Import the data.
dat <- read.csv("~/Downloads/Caleb Sleep Data JMP my analysis.csv", comment.char="#")
First, let’s look at the independent variable, ACEs (i.e., “ACE.T”).
# X = ACE
hist(dat$ACE.T,
xlab="ACEs",
main="")
I see this certainly isn’t normally distributed. However, the
assumption of regression analysis is not that the data are normally
distributed but that the residuals (errors) from the model are normally
distributed. In other words, all of the distances between \((\hat{y} - y)\) have to be normally
distributed.
mod.0=lm(SQS.T~ACE.T,dat) # Create a model where X predicts Y
hist(mod.0$residuals,
xlab="Residuals",
main="") # Plot the residuals of that model
The residuals appear normal at first glance. I’ll run a few more
“rigorous” plots.
plot(mod.0)
These plots might not make much sense to a newcomer. If you’re
interested in learning more, check out this
website.
My takeaway from them is that there aren’t any issues with violating the normality of residuals assumption. Or any regression assumptions for that matter. But let’s also check how residuals look in all the other models.

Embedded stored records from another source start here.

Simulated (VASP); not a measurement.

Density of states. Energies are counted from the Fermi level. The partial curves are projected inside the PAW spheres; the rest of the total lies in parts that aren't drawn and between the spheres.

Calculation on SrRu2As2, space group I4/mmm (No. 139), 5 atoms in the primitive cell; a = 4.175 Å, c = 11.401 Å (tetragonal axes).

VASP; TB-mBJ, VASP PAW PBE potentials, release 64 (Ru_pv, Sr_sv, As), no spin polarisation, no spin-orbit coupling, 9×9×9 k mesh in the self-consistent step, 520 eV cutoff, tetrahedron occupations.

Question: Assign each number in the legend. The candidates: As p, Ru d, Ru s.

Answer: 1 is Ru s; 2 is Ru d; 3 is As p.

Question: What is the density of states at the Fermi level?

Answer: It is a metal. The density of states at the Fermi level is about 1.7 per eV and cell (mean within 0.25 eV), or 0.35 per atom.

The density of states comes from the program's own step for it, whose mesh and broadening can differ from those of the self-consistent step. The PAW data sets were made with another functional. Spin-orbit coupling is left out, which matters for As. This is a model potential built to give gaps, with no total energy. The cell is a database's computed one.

mod.01=lm(dat$Inflexibilty.total~ACE.T,dat) # X predicts M
hist(mod.01$residuals) # Plot the model residuals
Everything looks pretty much okay here. Now for the other plots…
plot(mod.01)
I don’t see any issues with the model where X is predicting M
either.
mod.02=lm(SQS.T~ACE.T+dat$Inflexibilty.total,dat)
hist(mod.02$residuals)
For the full model (where X and M predict Y), there does appear to
be some slight issue with non-normal residuals.
plot(mod.02)
Yeah, the Q-Q plot confirms that the residuals aren’t quite
normal for the full model.
I’m not sure what the implications are for the final model having non-normal residuals. I know that, in general Sobel’s test is “frowned upon” because it makes assumptions that turn out to be implausible. Specifically, the distribution of the product of the coefficient for ACEs by itself predicting SQS and the coefficient ACEs+PI are not always normally distributed, as Sobel’s test assumes. That’s why, in general, people say to do a bootstrapped estimateion of that statistic (i.e., the product of those two coefficients).
# re-naming some variables for more convenient/readable code
X=dat$ACE.T
M=dat$Inflexibilty.total
Y=dat$SQS.T
# Creating the two models you need to calculate the total effect
# plus the direct and indirect effects
model.M <- lm(M ~ X)
model.Y <- lm(Y ~ X + M)
# loading libarary that conducts bootstrapped mediations
library(mediation)
## Loading required package: MASS
## Loading required package: Matrix
## Loading required package: mvtnorm
## Loading required package: sandwich
## mediation: Causal Mediation Analysis
## Version: 4.5.0
# run the bootstrap, save results as "results"
results <- mediate(model.M, model.Y, treat='X', mediator='M', boot=TRUE, sims=500)
## Running nonparametric bootstrap
# summarize "results
summary(results)
##
## Causal Mediation Analysis
##
## Nonparametric Bootstrap Confidence Intervals with the Percentile Method
##
## Estimate 95% CI Lower 95% CI Upper p-value
## ACME 1.417 1.060 1.82 <2e-16 ***
## ADE 0.605 0.142 1.04 0.008 **
## Total Effect 2.023 1.510 2.50 <2e-16 ***
## Prop. Mediated 0.701 0.550 0.91 <2e-16 ***
## ---
## Signif. codes: 0 '***' 0.001 '**' 0.01 '*' 0.05 '.' 0.1 ' ' 1
##
## Sample Size Used: 242
##
##
## Simulations: 500
Total effect = The effect of X on Y (both directly and indirectly)
ADE = Average Direct Effect, net effect of X on Y, after subtracting mediator
ACME = Average Causal Mediation Effect, mediation effect, strength of mediation effect
Prop. Mediated = the proportion of the total effect of X on Y that runs through the mediator.
In other words, it looks like you have a pretty robust mediation effect. I’m not too worried about one of the constituent regression models having non-normal residuals.
plot(results,xlim=c(0,3))
Above we see the point esitmates for the total effect, direct effect (ADE), and indirect effect (ACME) along with their bootstrapped 95% confidence intervals. Even if you account for some potential assumption breaking with the indirect effect, it would still be well above the direct effect and take up a larger proportion of the total effect compared to direct effect, IMO.